When the dust settled after this summer’s upfront negotiations concluded, it’s no surprise which ad sales chief had once again secured the biggest windfall. That would be Linda Yaccarino, chairman of advertising sales and client partnerships for NBCUniversal, who wrapped upfront sales of close to $6.5 billion for her company’s portfolio of two broadcast networks, 15 cable networks and more than 50 digital properties.
As NBC reclaimed the 18-49 demo lead last season among broadcasters, Yaccarino leveraged buyer demand for shows like breakout drama This Is Us and resurgent Saturday Night Live to secure CPM upfront increases in the high single digits, while volume was up 8 percent across the company’s entire portfolio.
Factoring in the upfront business for NBCUniversal’s three major sporting events in 2018—the Super Bowl, the Pyeongchang Winter Olympics and Telemundo’s Spanish-language rights to the World Cup—that $6.5 billion figure inches close to $7 billion, according to sources (Yaccarino herself declines to confirm it). This year, she’ll oversee more than $10 billion in ad revenue for the company.
It’s another triumph for Yaccarino, who arrived at NBCUniversal six years ago, after heading up ad sales for Turner. She initially was in charge of cable and digital sales, but within two years was elevated to head up all the cable and broadcast networks under a single portfolio—a then-revolutionary shake-up that was eventually adopted by almost all of her competitors.

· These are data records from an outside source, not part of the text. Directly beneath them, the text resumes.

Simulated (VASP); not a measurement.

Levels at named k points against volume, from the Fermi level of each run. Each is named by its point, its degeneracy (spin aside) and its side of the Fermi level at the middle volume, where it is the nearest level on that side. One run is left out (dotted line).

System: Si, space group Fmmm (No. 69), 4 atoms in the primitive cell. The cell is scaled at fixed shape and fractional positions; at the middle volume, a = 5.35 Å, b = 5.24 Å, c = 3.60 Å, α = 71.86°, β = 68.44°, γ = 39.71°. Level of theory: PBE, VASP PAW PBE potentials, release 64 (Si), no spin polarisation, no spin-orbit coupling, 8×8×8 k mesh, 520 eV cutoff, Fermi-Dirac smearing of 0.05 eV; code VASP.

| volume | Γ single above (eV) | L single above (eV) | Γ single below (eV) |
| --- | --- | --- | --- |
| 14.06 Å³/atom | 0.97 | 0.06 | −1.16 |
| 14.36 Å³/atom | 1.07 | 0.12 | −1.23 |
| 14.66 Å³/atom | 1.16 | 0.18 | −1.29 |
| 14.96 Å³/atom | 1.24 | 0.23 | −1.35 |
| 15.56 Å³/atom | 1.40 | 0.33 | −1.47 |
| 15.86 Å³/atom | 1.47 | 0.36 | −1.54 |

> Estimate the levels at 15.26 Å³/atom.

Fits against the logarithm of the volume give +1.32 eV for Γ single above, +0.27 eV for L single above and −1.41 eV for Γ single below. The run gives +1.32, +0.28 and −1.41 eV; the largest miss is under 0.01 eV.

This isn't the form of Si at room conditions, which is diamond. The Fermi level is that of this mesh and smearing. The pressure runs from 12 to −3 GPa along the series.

The Long Island, N.Y., resident was in an understandably jubilant mood as she relaxed on a sofa in her midtown Manhattan office and reflected on this year’s upfront, her battles with digital advertisers and Nielsen, and why she’s “the most competitive person you’ll ever meet.”
Adweek: Your upfront volume gains were higher than your competitors. What were you able to accomplish that others did not?
Linda Yaccarino: It’s a combination of things. I talk a lot about content, data and distribution. We have this giant mountain of content that is operating on all cylinders. We were also very strategic in how we went to the marketplace and said, “Let’s talk turkey: we are the biggest slice of what you can invest, and now there’s an ease of transaction across every screen, and we have the marketing and the data capabilities to deliver that to you.” People for the first time registered data-driven deals directly, so instead of registering by Bravo or USA, they said, we want to register this budget for the Audience Studio [data offerings]. That was a very big change, and people are looking at us differently now that we can transact in that way.
In March, you made that big commitment to transacting a billion dollars in ad inventory this year on data-based advertising via the Audience Studio. Now that upfronts are done, do you think you’re going to meet that lofty goal?
We are going to get pretty damn close. We more than tripled the amount of business we did last year, almost every single person renewed and the budgets have consistently escalated in size. That part of our business is really exploding.
You had an aggressive approach to selling Saturday Night Live last year, with a reduced ad load.
In hindsight, as provocative as it looked back then, on a post-analysis basis, Saturday Night Live was one of the most efficient things that any advertiser invested in. Our ratings were the highest they’ve been in 24 seasons, so as much of an increase in CPM that we asked people to pay for, the ratings went up to such an extraordinary degree, it was one of the most efficient, highest ROI of any piece of content they can invest in.
The season’s last four episodes aired live across all time zones, which was a bonus to anyone who bought inventory in the upfront. Could that happen again this year?
That’s still under discussion. That is probably not going to be decided until early September. It will be a content decision.